Editor’s note: In part one of this blog, Wayfair shared how it supports each of its 30 million active customers using machine learning (ML). Wayfair’s Vinay Narayana, Head of ML Engineering, Bas Geerdink, Lead ML Engineer, and Christian Rehm, Senior Machine Learning Engineer, take us on a deeper dive into the ways Wayfair’s data scientists are using Vertex AI to improve model productionization, serving, and operational readiness velocity. The authors would like to thank Hasan Khan, Principal Architect, Google for contributions to this blog.

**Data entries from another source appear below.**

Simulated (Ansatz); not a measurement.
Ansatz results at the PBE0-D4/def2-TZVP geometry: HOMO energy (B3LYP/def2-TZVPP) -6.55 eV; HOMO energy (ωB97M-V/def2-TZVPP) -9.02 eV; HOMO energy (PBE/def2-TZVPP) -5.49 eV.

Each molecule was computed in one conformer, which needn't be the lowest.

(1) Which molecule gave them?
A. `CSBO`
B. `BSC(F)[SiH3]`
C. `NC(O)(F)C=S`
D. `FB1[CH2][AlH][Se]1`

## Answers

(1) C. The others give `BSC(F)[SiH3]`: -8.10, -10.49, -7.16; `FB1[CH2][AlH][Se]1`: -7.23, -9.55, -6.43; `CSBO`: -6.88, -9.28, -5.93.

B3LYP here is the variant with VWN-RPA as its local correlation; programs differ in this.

When Google announced its Vertex AI platform in 2021, the timing coincided perfectly with our search for a comprehensive and reliable AI Platform. Although we’d been working on our migration to Google Cloud over the previous couple of years, we knew that our work wouldn’t be complete once we were in the cloud. We’d simply be ready to take one more step in our workload modernization efforts, and move away from deploying and serving our ML models using legacy infrastructure components that struggle with stability and operational overhead. This has been a crucial part of our journey towards MLOps excellence, in which Vertex AI has proved to be of great support.
Carving the path towards MLOps excellence
Our MLOps vision at Wayfair is to deliver tools that support the collaboration between our internal teams, and enable data scientists to access reliable data while automating data processing, model training, evaluation and validation. Data scientists need autonomy to productionize their models for batch or online serving, and to continuously monitor their data and models in production. Our aim with Vertex AI is to empower data scientists to productionize models and easily monitor and evolve them without depending on engineers. Vertex AI gives us the infrastructure to do this with tools for training, validating, and deploying ML models and pipelines.
Previously, our lack of a comprehensive AI platform resulted in every data science team having to build their own unique model productionization processes on legacy infrastructure components. We also lacked a centralized feature store, which could benefit all ML projects at Wayfair. With this in mind, we chose to focus our initial adoption of the Vertex AI platform on its Feature Store component.
An initial POC confirmed that data scientists can easily get features from the Feature Store for training models, and that it makes it very easy to serve the models for batch or online inference with a single line of code. The Feature Store also automatically manages performance for batch and online requests. These results encouraged us to evaluate the adoption of Vertex AI Pipelines next, as the existing tech for workflow orchestration at Wayfair slowed us down greatly. As it turns out, both of these services are fundamental to several models we build and serve at Wayfair today.
Empowering data scientists to focus on building world-class ML models
Since adopting Vertex AI Feature Store and AI Pipelines, we’ve added a couple of capabilities at Wayfair to significantly improve our user experience and lower the bar to entry for data scientists to leverage Vertex AI and all it has to offer:
1. Building a CI/CD and scheduling pipeline
Working with the Google team, we built an efficient CI/CD and scheduling pipeline based on the common tools and best practices at Wayfair and Google. This enables us to release Vertex AI Pipelines to our test and production environments, leveraging cloud-native services.